Mount Rainier Snow Slab
March 18, 2010
Photographer: John Race (top), Jay Brazzell (bottom)
Summary Author: Jay Brazzell
The photos above were taken while ascending Mount Rainier, Washington on February 18, 2010. The wind scalloped snow slab, shown at top, was waist deep. On the upper reaches of this slab a fracture could be detected and our lead guide, J.R. (John Race) said the slab could fail at any time. Our elevation was just over 11,000 feet (3,353 m). We had climbed to inspect a route to the summit, but as it turned out the avalanche risks were too high and we had to abort the summit bid. Up on the Ingraham Glacier there had been an avalanche earlier in the day.

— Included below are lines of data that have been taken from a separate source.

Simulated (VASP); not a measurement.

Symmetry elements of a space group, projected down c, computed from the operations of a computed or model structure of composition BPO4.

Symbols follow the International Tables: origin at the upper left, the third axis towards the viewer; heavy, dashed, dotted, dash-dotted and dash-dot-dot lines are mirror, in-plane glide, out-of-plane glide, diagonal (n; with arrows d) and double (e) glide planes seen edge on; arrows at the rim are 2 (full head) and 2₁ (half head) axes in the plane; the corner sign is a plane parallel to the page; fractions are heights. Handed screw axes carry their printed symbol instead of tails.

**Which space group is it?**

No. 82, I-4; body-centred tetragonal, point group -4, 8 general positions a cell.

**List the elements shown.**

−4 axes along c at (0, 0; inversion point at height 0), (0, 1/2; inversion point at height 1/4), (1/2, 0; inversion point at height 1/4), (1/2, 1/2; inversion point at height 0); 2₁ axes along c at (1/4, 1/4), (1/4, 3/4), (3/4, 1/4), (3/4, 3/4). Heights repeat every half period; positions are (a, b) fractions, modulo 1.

I don’t know exactly when this beautifully scalloped slab broke off; however, the angle of the slope and the size of the fracture were indicative of an imminent slide. I'm just glad we got off this section of the mountain when we did. As shown in the bottom photo, some huge glacier blocks were holding back an immense snow field – out of the picture at upper left. If we caused even a small avalanche it could trigger those blocks to go and the result could have been disastrous. It was simply too dangerous to do anything but descend. Shown on the bottom photo are J.R. and Aaron Mainor, the lead guides inspecting the route. Brian Florence is looking back toward the camera.